Opinion By: Jack Conway, Attorney General; Amye L. Bensenhaver, Assistant Attorney General

Open Records Decision

The question presented in this appeal is whether the Louisville Metro Council violated the Open Records Act in denying Frederick D. Hatmaker's November 29, 2007, request for "all non-privileged information contained in the file" identified as:

A1 ID: 983790

A1 Name: Carolyn Hatmaker Property

Activity ID: ENV 2007001

Metro Council Member: Stewart Benson

Mr. Hatmaker indicated that his request included "emails, telephone contacts, exhibits, and any other correspondence. " For the reasons that follow, we find that the Council's reliance on KRS 61.878(1)(a) and (i) to deny Mr. Hatmaker's request in its entirety was partially misplaced.

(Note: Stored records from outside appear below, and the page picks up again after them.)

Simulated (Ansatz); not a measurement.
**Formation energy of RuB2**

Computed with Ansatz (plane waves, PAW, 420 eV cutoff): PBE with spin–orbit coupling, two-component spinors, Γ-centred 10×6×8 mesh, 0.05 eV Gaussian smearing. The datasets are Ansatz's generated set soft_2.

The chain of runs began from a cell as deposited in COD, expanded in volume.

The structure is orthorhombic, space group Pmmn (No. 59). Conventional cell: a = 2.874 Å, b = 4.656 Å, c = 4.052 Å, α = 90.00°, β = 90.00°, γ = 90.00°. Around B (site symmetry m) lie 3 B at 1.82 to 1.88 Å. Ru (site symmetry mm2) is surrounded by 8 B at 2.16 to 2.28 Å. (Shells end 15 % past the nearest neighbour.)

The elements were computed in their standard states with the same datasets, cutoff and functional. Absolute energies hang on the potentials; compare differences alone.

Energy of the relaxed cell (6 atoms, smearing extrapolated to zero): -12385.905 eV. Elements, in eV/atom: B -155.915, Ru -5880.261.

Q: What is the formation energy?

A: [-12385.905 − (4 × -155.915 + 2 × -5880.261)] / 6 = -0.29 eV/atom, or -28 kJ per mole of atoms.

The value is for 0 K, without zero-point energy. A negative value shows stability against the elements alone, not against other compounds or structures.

In its December 6, 2007, response to Mr. Hatmaker's request, Metro Council Clerk Kathy Herron advised that "there only exists some email correspondence and such correspondence is exempt from disclosure under KRS 61.878(1)(i) (notes, correspondence with private individuals) and (a) (unwarranted invasion of personal privacy) ." She explained that "Mr. Benson has chosen to invoke those statutory exemptions because the correspondent wishes to remain anonymous. "

By letter dated April 30, 2008, Jon L. Fleischaker initiated this open records appeal on behalf of Mr. Hatmaker, asserting that "[u]nder the requisite strict construction, neither of these exceptions to disclosure permits the Metro Council to withhold the public records at issue here." It was Mr. Fleischaker's position that a correspondent's desire for anonymity, standing alone, "is a woefully inadequate reason to invoke [KRS 61.878(1)(a) ]," and that the Council "did not provide an explanation of how the exemption applies to the records withheld . . . ." By the same token, Mr. Fleischaker argued, the Council failed to explain how KRS 61.878(1)(i) applies to the disputed records. He noted that "[t]here is no suggestion that the 'correspondent' is a private individual," no "information regarding the purpose of the correspondence, " no "indication as to whether there was an ongoing action by the Metro Council with respect to the Carolyn Hatmaker property," and therefore no meaningful way to ascertain whether the records actually qualify for exclusion under KRS 61.878(1)(i), or consist of "'correspondence with private individuals' where an agency is asked to rely on the writing to take some action" and therefore not properly excludable under KRS 61. 878(1)(i) as construed in OAG 99-ORD-220. 1

In supplemental correspondence directed to this office following commencement of Mr. Fleischaker's appeal, the Council expanded on its position through Assistant Jefferson County Attorney Paul V. Guagliardo. Noting that "there is no statute or judicial decision in this state that holds that a citizen's private communication to an elected official is a matter of inherent public interest, " Mr. Guagliardo maintained that "[t]he correspondent's personal privacy trumps the minimal public interest in the substance of the correspondence . . . ." He described "the nature of the correspondence to Mr. Benson" as "an expression of citizen's concerns," asserting that "[t]he correspondent's privacy interests were not 'created' by his/her wish to remain anonymous . . .[, but] already existed and were merely reinforced by the correspondent's expression of his/her desire to remain anonymous. "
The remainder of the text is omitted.